This morning I called my boss and left her a message; I said that I would be unable to be at work because I would be helping my grandmother for most of the day. After lying about spending the day with my dying grandmother (if you ask me, she’s already dead, but that’s a tale for another day) in her nursing home, I hung up the phone and went back to sleep. This has become a typical, if not regular routine. I’m rather happy that my grandmother is stuck in a nursing home; it gives me a reason to occasionally miss work.
I slept in until noon. I didn’t get up because I was getting hungry, but because I needed to shower. It’s August in Columbus, Ohio and that means it’s really effing hot. Especially for those of us who sleep in lofted beds. See, that means I’m higher off the ground and well, heat rises, so I get pretty hot in my bed.
Heat and summer and August aside, I think I made a good decision by staying home today to do nothing. Literally nothing. I did go and get a burrito and a soda to satisfy my glutton and sugar addiction, but that only requires a fifteen minute car ride and a swipe of my credit card. Nothing too difficult there. As I was munching on my burrito and watching some show that I downloaded, I realized that if I had all the wealth and power in the world, my day would not have been any different. That was the first epiphany of the lazy day.
The movie Office Space may ring a bell here; however, I think I fall on a deeper level than Ron Livingston. At the end of the movie, Peter was actually doing something. I, on the other hand, don’t want to do anything. Ever. The challenge behind this quest is that while I don’t want to do anything, I still want to get paid; I still want to make money. Rent and bills still need to be paid, there are some video games that need to be purchased, and a car may need to be bought in the future. So the ultimate question becomes: How do I do nothing and still make money? Humans have been seeking this answer for decades, maybe even centuries and I want to find the answer. I think it’s a lot harder to be lazy than what it seems. The ground work must be laid for laziness to occur and that ground work is costly, time-consuming, and difficult.

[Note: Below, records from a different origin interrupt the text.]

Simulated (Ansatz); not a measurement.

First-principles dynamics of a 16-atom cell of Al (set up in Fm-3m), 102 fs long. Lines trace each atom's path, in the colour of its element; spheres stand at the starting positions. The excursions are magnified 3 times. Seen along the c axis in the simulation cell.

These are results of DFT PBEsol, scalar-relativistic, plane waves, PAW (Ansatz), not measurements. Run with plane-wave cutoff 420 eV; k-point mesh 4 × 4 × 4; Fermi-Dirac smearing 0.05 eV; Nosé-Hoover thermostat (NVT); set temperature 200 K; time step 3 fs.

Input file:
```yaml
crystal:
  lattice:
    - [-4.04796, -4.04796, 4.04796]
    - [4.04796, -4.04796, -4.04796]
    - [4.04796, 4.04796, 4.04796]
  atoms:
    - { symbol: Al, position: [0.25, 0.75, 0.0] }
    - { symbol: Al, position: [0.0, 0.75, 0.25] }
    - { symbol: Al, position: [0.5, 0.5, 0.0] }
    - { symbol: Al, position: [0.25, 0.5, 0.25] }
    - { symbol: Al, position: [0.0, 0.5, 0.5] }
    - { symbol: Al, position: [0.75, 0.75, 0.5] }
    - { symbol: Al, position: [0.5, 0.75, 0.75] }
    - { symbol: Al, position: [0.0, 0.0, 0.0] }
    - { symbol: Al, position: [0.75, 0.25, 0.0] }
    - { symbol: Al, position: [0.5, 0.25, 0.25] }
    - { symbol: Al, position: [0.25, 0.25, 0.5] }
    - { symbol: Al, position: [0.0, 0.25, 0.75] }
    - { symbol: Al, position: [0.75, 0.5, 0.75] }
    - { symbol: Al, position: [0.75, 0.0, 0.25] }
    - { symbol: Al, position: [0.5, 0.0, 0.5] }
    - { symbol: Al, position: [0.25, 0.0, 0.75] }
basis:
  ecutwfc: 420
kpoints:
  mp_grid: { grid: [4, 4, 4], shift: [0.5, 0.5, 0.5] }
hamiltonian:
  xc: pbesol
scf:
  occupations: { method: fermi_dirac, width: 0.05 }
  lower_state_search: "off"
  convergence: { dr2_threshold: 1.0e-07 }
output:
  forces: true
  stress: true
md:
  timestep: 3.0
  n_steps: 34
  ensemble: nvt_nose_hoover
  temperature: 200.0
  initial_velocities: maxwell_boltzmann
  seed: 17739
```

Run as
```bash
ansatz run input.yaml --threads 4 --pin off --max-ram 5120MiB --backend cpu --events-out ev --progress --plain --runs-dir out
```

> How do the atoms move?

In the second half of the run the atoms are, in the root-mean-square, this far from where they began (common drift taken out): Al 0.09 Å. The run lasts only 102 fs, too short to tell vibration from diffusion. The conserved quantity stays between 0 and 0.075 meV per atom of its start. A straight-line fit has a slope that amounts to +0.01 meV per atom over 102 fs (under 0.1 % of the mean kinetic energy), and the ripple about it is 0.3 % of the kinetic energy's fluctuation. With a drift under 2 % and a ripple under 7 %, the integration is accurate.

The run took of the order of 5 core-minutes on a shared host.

In the end, if done correctly, it must be worth it. Look at me; I’m already wondering if I can do the same thing tomorrow morning. It would be stupid to try, but my mind is already wandering there. It wants to stay home, sleep until one or two in the afternoon, and then play video games and watch movies or read and maybe type some stupid soliloquy about life. Today has been a good, lazy day. Unfortunately, I can’t repeat it yet. I still don’t know the answer to the ultimate lazy question. I’ll keep looking though.
And why is it so effing hot in August. Rhetorical question there. Doesn’t change anything. It’s still hot and I hate summer. The perfect solution for hot summer nights is a long, cold shower where I can shiver and think and pray. Yes, I actually pray all the time in the shower. Plus, the shower is a great place to begin another day of August. If there is one piece of truth out of this entire collection of bits and bytes, it’s that I will never name my daughter after this cursed, hellish month.